Search code examples
javasortingmergesort

Mergesort running faster on larger inputs


I'm working on an empirical analysis of merge sort (sorting strings) for school, and I've run into a strange phenomenon that I can't explain or find an explanation of. When I run my code, I capture the running time using the built in system.nanotime() method, and for some reason at a certain input size, it actually takes less time to execute the sort routine than with a smaller input size.

My algorithm is just a basic merge sort, and my test code is simple too:

//Get current system time
long start = System.nanoTime();
//Perform mergesort procedure
a = q.sort(a);
//Calculate total elapsed sort time
long time = System.nanoTime()-start;

The output I got for elapsed time when sorting 900 strings was: 3928492ns For 1300 strings it was: 3541923ns

With both of those being the average of about 20 trials, so it's pretty consistent. After 1300 strings, the execution time continues to grow as expected. I'm thinking there might be some peak input size where this phenomenon is most noticeable.

So my Question: What might be causing this sudden increase in speed of the program? I was thinking there might be some sort of optimization going on with arrays holding larger amounts of data, although 1300 items in an array is hardly large.

Some info:

  • Compiler: Java version 1.7.0_07
  • Algorithm: Basic recursive merge sort (using arrays)
  • Input type: Strings 6-10 characters long, shuffled (random order)

Am I missing anything?


Solution

  • Am I missing anything?

    You're trying to do a microbenchmark, but the code you've posted so far does not resemble a well working sample. To do so, please follow the rules stated here: How do I write a correct micro-benchmark in Java?.
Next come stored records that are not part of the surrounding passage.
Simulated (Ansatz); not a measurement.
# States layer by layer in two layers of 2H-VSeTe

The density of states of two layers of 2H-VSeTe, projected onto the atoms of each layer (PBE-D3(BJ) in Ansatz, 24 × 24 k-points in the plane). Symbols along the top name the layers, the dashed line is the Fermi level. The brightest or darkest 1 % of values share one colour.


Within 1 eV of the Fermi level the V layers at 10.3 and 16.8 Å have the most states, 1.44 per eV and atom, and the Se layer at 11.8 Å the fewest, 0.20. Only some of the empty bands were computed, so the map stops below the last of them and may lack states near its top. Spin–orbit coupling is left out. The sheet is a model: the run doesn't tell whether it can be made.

    The explanation about your code being faster is because after some iterations of your method, the JIT will trigger and the performance of your code will be optimized, thus your code getting faster, even when processing larger data.

    Some recommendations:

    • Use several array/list inputs with different size. Good values to do this kind of analysis are 100, 1000 (1k), 10000 (10k), 100000 (100k), 1000000 (1m) and random size values between these. You will get more accurate results when performing evaluations that take longer time.
    • Use arrays/lists of different objects. Create a POJO and make it implement the Comparable interface, then execute your sort method. As explained above, use different arrays values.

    Not directly related to your question, but the execution results are based on the JDK used. Eclipse is just an IDE and can work with different JDK versions, e.g. at my workplace I use JDK 6 u30 to work on projects on the company, but for personal projects (like proof of concepts) I use JDK 7 u40.